Friday, February 3, 2012

I recently wrote about the explosion of business spam.

One of my blog commenters introduced me to Unsubscribe.com which provides a free, timesaving, easy to use unsubscribe utility.

Numerous times a day, I click on an email scroll to the unsubscribe area, have to figure out the proprietary unsubscribe functionality of the business spammer, retype my email address, and hope it works since unsubscribe sites are generally slow and unreliable.

With Unsubscribe.com, I just download a plug in for my email client (apple mail), and simply click on the unsubscribe icon whenever unwanted email appears in my inbox.   The unsubscribe servers use natural language processing to figure out the unsubscribe methodology and send the unsubscribe request.

It has easily saved me 15 minutes a day.

Of course the ultimate answer would be for advertisers to act more ethically.   I had a great conversation with Dave Smith, Compliance Officer for Constant Contact about their efforts to enforce email advertising best practices.    A few items

1.  They ask their clients to certify pre-existing business relationships or opt-in before sending email.   Some clients do not follow this policy guidance the Constant Contact compliance team does their best to identify and stop abuses by their customers.

2.  They created "Safe Unsubscribe" to make it easier for recipients to remove themselves from mailing lists.   It really works - Safe Unsubscribe does actually stop the flow of advertising.

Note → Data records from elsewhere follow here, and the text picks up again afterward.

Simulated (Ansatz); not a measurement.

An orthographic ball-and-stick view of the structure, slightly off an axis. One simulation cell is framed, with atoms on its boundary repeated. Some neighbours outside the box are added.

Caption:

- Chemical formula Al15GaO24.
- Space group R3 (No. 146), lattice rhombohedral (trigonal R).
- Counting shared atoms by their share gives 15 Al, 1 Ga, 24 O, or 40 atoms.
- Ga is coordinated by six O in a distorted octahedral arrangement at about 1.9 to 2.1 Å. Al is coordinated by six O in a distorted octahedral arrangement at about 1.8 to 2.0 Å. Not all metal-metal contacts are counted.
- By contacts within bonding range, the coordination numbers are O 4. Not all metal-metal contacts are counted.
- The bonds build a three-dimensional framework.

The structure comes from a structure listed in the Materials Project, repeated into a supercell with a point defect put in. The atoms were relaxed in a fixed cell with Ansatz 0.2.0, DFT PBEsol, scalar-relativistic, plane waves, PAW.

3.  They will honor a  global "do not call" designation for all email newsletters if such a request is made to the compliance department.

My wife uses Constant Contact for her NKG Art Gallery Newsletter, so I'm not opting out of all communications just yet.   Only a small portion of my business spam comes from advertisers using Constant Contact - a tribute to their ethical marketing compliance efforts.

A utility to automatically unsubscribe and a company using a compliance team to reduce unwanted email.    That's cool!